When I was trying to work out how I would curate or collect my ideas together to try and make a cohesive collection, I decided on a title - Coast to Hedgerow. I was specifically thinking about my native NZ coast, which has some of my favourite plants and images held in memory, and the hedgerows and natural spaces around my home in North Devon. But of course there is a lot of coast around North Devon and a lot of other unique flora and fauna in New Zealand. And lets face it, our environment is a never ending source of inspiration and design…
So, I’m going to start with my favourite coastal piece. This is inspired by New Zealand coastal regions
There is the west coast of the South Island - if you stand on the beach at Hokitika – and look one way out over the Tasman Sea, sort of towards Tasmania, and then turn around and the start of the Southern Alps kind of slap you in the face – they look like they are rising up from your feet. There are the beaches of the east coast of the North Island where I grew up – the cold pacific ocean of Waimarama (where I foolishly read Jaws while staying with a friend one summer – no more swimming that year!), Ocean Beach and Te Awanga - where I still love to go when I’m home.
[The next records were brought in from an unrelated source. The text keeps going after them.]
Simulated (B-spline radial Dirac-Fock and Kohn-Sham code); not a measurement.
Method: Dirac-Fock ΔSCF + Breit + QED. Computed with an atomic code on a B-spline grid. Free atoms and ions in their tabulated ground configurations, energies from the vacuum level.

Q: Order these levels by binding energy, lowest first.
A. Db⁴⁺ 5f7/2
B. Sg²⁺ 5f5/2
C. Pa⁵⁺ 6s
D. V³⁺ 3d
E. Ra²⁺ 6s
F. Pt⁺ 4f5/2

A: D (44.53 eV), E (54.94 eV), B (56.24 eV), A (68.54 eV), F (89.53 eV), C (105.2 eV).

One of New Zealand’s most iconic native plants is flax (Harakeke) it grows pretty much everywhere and the native birds love it, and I can’t think of NZ coast without it being there - and in the gardens, and the wetlands and everywhere else - but when I look at photo’s from around the coast it’s always there… and often with old weathered gateposts. I love old gateposts (I have one at the bottom of my own garden, which I include here, because it makes me laugh). The wood turns to a lovely soft shade of grey, it’s cracked, and worn – usually full of critters – and just adds atmosphere somehow. Maybe it’s ghosts, or just a visual reminder of time passing, I don’t know, but I do know I love an old gatepost!
New Zealand has amazing clouds – now don’t get me wrong – the whole world has amazing clouds… and in North Devon we have more than our fair share of cloud. But something I have noticed in travelling around is that clouds are different in different places, and they provide very different qualities to places, whether it’s the light and colour tones or just atmospheric changes – I don’t know, and to be honest it doesn't really matter – but I do find it fascinating. Anyway, there is cloud, quite a lot of it on the west coast, and it can be beautiful!
So, these are some of the images that are often in my mind. Trying to pull them together into a picture that can be called a design, and then be turned into ‘something’ that is decorative and functional, and hopefully means something to someone else – that just takes cogitation, mulling over, daydreaming, musing, ruminating … and all that.